Amendments are effective for annual reporting periods beginning on or after January 1, 2018 with anticipated permitted application.

 

Interpretation applicable from 2018:

 

a) IFRIC 22- Transactions in foreign currency and considerations paid in advance.

 

IFRIC 22 Interpretation, issued by the International Accounting Standards Board, developed by the IFRS Interpretations Committee, addresses how to determine the date of the transaction for the purpose of establishing the exchange rate to be used in the initial recognition of the asset, expense or related income on the write-off of a non-monetary asset or non-monetary liability arising from the payment or collection of the anticipated consideration in foreign currency.

 

It is established that the date of the transaction for the purpose of determining the exchange rate to be used in the initial recognition is the date on which an entity initially recognizes the non-monetary asset or non-monetary liability arising from the payment or collection of the anticipated consideration. If there are multiple payments or prepayments, the entity will determine a date of the transaction for each payment or collection of the anticipated consideration.

 

Standard applicable from 2019:

 

In January 2016, the IASB published a new accounting standard, IFRS 16 - Leases, which repeals IAS 17 - Leases and the related interpretation guides.

 

The main changes in relation to the previous rule are:

 

i. IFRS 16 provides a comprehensive model for the identification of lease contracts and their treatment in the financial statements of tenants and landlords.

 

ii. The new standard applies a control model for the identification of leases, distinguishing between leases and service contracts based on whether there is an asset identified and controlled by the customer.

 

iii. The distinction between operating and finance leases is eliminated; therefore, the assets and liabilities of all leases are recognized, with some exceptions, for leases of short-term low-value assets.

 

iv. The standard does not include significant changes in the requirements for the lessor's accounting.

 

The standard is effective for annual periods beginning on or after January 1, 2019, with early application permitted for entities that have also adopted IFRS 15- Income from Contracts with Customers.

 

As of today, Simec continues to evaluate the effect that this new standard could have on its financial statements.

 

Amendments applicable from 2019:

 

a) Amendment to IFRS 28 - Long-term investments in associates and joint ventures.

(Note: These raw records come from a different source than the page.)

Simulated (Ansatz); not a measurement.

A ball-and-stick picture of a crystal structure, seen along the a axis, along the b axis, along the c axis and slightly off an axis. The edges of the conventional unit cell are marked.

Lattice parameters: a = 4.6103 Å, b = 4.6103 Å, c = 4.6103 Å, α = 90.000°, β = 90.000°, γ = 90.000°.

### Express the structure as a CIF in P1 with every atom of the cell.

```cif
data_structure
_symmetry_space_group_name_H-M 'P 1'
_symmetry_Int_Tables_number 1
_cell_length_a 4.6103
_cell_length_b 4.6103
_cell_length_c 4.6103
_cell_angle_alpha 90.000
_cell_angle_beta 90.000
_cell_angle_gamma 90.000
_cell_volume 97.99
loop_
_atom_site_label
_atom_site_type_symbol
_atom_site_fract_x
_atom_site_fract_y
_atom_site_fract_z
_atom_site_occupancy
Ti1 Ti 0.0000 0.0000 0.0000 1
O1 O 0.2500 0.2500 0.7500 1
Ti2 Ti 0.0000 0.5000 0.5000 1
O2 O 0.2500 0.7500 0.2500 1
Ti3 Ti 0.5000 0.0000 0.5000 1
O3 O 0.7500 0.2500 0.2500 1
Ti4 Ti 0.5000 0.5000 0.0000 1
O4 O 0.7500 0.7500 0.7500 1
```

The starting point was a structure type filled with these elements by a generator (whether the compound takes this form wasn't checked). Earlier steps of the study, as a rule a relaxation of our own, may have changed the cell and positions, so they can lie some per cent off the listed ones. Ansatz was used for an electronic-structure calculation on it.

This amendment clarifies that entities will account for long-term investments in an associate or joint venture (to which the equity method is not applied), using IFRS 9 before accounting for losses or losses due to impairment, applying IAS 28.

 

b) Amendment to IFRS 3 - Business combination.

This amendment clarifies that when an entity obtains control of a business that is a joint operation, it will measure again the participation maintained in that business.

 

c)Amendment to IFRS 11 - Joint agreements.

This amendment clarifies that when an entity obtains joint control of a business that is a joint operation, it will measure again the participation maintained in that business

 

d) Amendment to IAS 12 - Income tax.

This amendment clarifies that an entity will account for all the consequences of dividends on income tax in the same way, regardless of how the tax arises.

 

e) Amendment to IAS 23 - Costs for loans.

This amendment clarifies that when an asset that meets the requirements to be suitable for its intended use or sale, an entity will treat as part of the general loans, the outstanding loans taken to obtain that eligible asset.

 

f) Amendment to IAS 19 - Benefits to employees.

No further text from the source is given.